America touts "exceptionalism," a country that has spread liberty and democracy all over the world. Yet one has to ask if what we have seen in the primary and general election campaigns over the past two years resembles democracy or if it is just a farce.
America pats itself on the back over winning the Great War, which started in 1914, but the US didn't enter until 1917. This praise continues with World War II, which started in September 1939. America didn't enter until 1941 after the Pearl Harbor attack. America had the wealth and industrial power to support an expensive war effort and subsequently the Korean conflict and a lengthy cold war.
The world was on the brink of a nuclear holocaust 50 years ago during the Cuban missile crisis. Fortunately, the USSR blinked and a catastrophe was avoided.

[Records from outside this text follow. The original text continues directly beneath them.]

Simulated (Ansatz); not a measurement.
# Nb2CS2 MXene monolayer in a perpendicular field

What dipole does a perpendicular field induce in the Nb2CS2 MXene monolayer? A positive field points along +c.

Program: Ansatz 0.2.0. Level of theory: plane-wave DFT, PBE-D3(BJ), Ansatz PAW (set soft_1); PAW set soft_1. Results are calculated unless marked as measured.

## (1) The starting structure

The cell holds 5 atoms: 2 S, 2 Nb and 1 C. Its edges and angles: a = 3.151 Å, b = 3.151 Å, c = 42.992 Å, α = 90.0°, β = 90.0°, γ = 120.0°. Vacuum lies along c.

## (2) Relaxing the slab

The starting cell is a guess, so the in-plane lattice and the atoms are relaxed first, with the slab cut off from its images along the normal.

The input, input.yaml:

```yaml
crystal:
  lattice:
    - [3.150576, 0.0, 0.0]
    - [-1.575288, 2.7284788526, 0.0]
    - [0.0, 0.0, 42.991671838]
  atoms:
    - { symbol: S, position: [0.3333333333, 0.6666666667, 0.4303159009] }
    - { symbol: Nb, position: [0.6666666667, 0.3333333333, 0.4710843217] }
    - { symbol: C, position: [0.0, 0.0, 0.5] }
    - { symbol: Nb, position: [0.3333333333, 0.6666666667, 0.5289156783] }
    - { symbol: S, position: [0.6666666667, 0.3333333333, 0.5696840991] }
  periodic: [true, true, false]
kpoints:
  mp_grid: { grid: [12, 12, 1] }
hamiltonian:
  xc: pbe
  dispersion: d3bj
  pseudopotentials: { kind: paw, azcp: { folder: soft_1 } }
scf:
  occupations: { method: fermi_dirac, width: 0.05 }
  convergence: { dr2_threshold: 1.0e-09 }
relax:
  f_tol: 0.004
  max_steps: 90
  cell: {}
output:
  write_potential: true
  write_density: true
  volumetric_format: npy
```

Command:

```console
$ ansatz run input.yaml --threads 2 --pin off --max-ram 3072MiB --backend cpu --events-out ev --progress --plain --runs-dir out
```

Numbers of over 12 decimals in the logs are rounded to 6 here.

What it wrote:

In the intervening years there was the unsuccessful war in Vietnam, followed by Afghanistan and Iraq. In the latter two cases one has to ask what if anything was achieved.
Fast-forward to 2012 and the American election campaign. Hundreds of millions of dollars have been expended in both the Republican primary and the general election. Candidates have been supported by wealthy donors on both sides and Super PACs have increasing influence.
The large amounts of money have aided in smear campaigns, each side demonizing the other. Seldom is there a serious discussion on the campaign trail and the four debates have been a windfall for fact-checkers.
The American main stream media is complicit in the misinformation campaign, displaying obvious bias to one candidate or the other, even distorting the fact checks. Petty issues have been the order of the day for the world's only superpower. For a country that asserts its power across the globe, "Big Bird, Binders and Bayonets," have been the order of the day.
While a serious honest discussion on the economy, foreign policy, the environment and energy policy should have been on the radar, there was a charade of four debates, including the vice presidential debate.
Mitt Romney apparently won the first debate because the incumbent president was absent. The fickle electorate apparently switched their opinion and the momentum moved to Romney. This was followed by the vice presidential debate, and apparently the momentum continued in favor of Romney.
Then followed the second presidential debate. The fact-checkers again were out in full force and spin masters went spinning. Most of the week was occupied by the media on whether or not Candy Crowley had interfered and helped the president. Congratulations, mainstream media.
The third and final debate was on foreign policy. Fact-checkers will be busy for two weeks sorting out the distortions, but will it matter?
During the last debate the president was combative and obviously hoping to stir up a fight with Romney. After sitting back a few hours, the debate couldn't have been worse for a subject as serious as foreign policy and all the trouble spots in the world.
What you saw were two candidates that were in lockstep on most issues, but each one was determined to tell the public that they could do it better.
The Canadian Broadcasting Corporation's Neil MacDonald, well-known for his left leaning reports, even had to concede that,
"Monday night, though, Obama attacked first and attacked often, effectively calling Romney a liar, pointing, sometimes correctly, to his contradictory declarations, and tossing out sarcastic slap downs.
But it just didn't seem to work. Once more, Romney was a step ahead.
Rather than firing back, he responded with an air of regretful forbearance, on two occasions telling Obama "attacking me is not an agenda. Attacking me is not talking about how we're going to deal with … challenges."
Then, in his closing statement, he talked about the torch changing hands. He talked about getting people off food stamps, "not by cutting the program, but by getting them good jobs."
With the large influx of corporate money to fund elections, US elections have become a farce. Almost anything goes in love and war. Although the electorate professes to have a distaste for attack ads, they work.
Global influence is the hallmark of US foreign policy and this should include the global economy, a Middle East strategy, influence in Asia and Europe and the Americas. This begs the question if anyone heard a clearcut policy by either candidate during these debates. The answer has to be a resounding no.
America's system keeps the country in a constant campaign mode. Once the general election is over, the campaign for the midterm election will heat up. With a polarized electorate the elections have become a farce and a war of ideologies. In the end no one wins, except for the lobbyists and big money donors.
Democracy becomes the big loser. Winners cater to those that donated the big bucks and the general public becomes the pawn of this elaborate farce.